Growing sales by stepping back in time

Harj Dhasee, one of our expert retailer columnists, focuses on how he’ll be growing sales and hitting this and next year’s targets.

Harj Dhasee, one of our expert retailer columnists, focuses on how he’ll be growing sales and hitting this and next year’s targets.

On February 16 for two weeks my shop is having a revamp as we switch it over to Nisa’s ‘Store of the Future 2’ format, aiming at growing sales. We’re changing the colours of the store, the signage and introducing in-store graphics that will mean customers will be able to see what the store used to look like in the 1900s when it first opened.

Because we’re a village store we’re going to put in old photos of Mickleton, including how the high street used to look and how the village has progressed over the years.

The graphics will make the store more local and really embed it in the community.

We’ve had the current format for four years, so we thought it was time to give the store a refresh. We’re also reducing our ambient lines and bringing in more of a fresh theme. We will be increasing our space on chilled and freshly baked bread. We’re going from half a bay of fruit and veg to two bays, while also increasing our cheese selection.

We’ll have wicker baskets in the fridge to give it more of an old grocery feel. We’re taking out our deli because of the amount of square footage it takes up and the cost of running it. Instead, we’re going to pre-pack the deli lines, so people will still be able to buy it.
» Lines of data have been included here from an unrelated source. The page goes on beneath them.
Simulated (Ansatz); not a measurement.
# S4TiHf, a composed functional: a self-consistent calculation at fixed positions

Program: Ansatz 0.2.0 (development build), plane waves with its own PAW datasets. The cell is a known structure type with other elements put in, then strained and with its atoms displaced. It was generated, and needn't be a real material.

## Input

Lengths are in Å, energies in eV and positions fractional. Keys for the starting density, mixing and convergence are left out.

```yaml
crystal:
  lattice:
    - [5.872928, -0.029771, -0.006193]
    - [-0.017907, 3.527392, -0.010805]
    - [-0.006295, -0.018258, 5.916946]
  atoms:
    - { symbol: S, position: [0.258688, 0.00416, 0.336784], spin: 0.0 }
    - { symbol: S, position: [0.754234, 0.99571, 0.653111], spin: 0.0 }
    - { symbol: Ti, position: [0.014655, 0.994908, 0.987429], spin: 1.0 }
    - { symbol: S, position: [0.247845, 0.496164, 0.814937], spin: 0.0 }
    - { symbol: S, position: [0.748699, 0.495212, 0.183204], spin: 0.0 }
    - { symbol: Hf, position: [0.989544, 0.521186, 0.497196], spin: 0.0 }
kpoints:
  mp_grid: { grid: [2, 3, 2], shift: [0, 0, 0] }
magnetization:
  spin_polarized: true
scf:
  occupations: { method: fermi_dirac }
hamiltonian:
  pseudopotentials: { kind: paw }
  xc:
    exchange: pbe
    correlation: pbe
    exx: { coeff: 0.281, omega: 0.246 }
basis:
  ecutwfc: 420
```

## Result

I’m hoping to get a 10% uplift from the revamp, which we are funding through our Nisa development fund. We’re a fully-fledged Nisa store as we buy 95% of our goods from them, so a percentage of our spend goes into a separate pot, which can only be used for store improvement.

Retailers need to revamp their store every three or four years. It keeps the store fresh and keeps you in touch with consumer trends. Consumer habits have changed a lot in the past four years with more people shopping locally more often, so fresh is a key area. We’re currently doing 27% on our fresh intake and our target next year is to hit 35% in fresh sales.   

Over the year you become really heavy with promotions and new products being released, so this gives us a chance to give the whole store an overhaul. Since October we’ve been reducing lines and clearing through dead stock. We have a look every August at what changes we are going to make the following year.

You have to plan ahead if you want to grow – and you have to work out how you’re going to make more of your customers.